How this movie doesn't get more acclaim is strange.
The prophetic and imaginative Michael Crichton ("Andromeda Strain", "Coma", "WestWorld" directs his own screenplay. Michael Crichton had a prescience in his vision and this movie is no exception. Getting hung up on setting the movie "in the future" never presented a dilemma for Crichton. He just uses contemporary settings to bring the movie closer to home. The technology may be beyond our means, but it still affects us all today.
The movie stars brilliant and eclectic Ben Gazzara ("The Killing of a Chinese Bookie", "The Big Lebowski"), Storied great E.G. Marshall ("12 Angry Men", "Creepshow"), Prolific Martin Sheen ("Apocalypse Now", "The Dead Zone") and Television guest star William Windom ("Star Trek: The Doomsday Machine", "Escape from the Planet of The Apes").

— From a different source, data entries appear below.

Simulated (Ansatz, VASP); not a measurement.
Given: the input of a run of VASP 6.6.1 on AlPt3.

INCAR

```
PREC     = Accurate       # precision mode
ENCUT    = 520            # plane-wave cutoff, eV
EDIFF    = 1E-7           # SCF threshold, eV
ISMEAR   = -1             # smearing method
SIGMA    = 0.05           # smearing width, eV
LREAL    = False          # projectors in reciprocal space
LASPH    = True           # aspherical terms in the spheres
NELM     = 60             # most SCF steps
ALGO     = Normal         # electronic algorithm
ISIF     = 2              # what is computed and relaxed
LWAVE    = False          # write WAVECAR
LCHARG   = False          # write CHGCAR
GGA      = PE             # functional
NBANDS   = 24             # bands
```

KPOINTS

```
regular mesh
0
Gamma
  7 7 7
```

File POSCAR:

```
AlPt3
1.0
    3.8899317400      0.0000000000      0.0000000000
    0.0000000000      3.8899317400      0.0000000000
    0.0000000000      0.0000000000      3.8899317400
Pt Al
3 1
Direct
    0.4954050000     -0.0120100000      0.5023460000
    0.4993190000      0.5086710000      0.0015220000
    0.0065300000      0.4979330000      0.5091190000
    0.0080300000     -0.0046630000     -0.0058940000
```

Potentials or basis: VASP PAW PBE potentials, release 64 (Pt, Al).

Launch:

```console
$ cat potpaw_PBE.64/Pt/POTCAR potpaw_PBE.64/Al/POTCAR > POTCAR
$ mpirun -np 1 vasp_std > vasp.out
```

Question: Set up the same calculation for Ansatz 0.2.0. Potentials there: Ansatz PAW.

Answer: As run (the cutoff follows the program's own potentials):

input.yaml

The musical score is even composed by composer-great Jerry Goldsmith. Its reminiscent of "Hawaii 5-0", "McQ" or "The French Connection" a typical, but lively, 70s-style action cop-show movie background score. I love background scores like this. Its a really good one. The sunset of actual orchestral background scores.
The story revolves around a political activist-millionaire-terrorist who steals a large supply of nerve gas and threatens to release it in San Diego, which is hosting the Republican National Convention.
Sounds simple. The movie is really thrilling for a TV Movie, the story has a familiar contemporary feel, the acting and musical score are good. The movie was filmed in early 1970s San Diego and for anybody who loves or lives in San Diego (like me), the movie is a great archive piece to record how San Diego was 40 years ago. Much more watchable than "Attack of the Killer Tomatoes".
Could the movie have been better? Sure it could. It suffered from low-budget syndrome. Michael Crichton's visionary writing shakes most of the deficiencies the move has and makes this a great TV-Special...certainly one of my top 10-made for TV Movies of all time.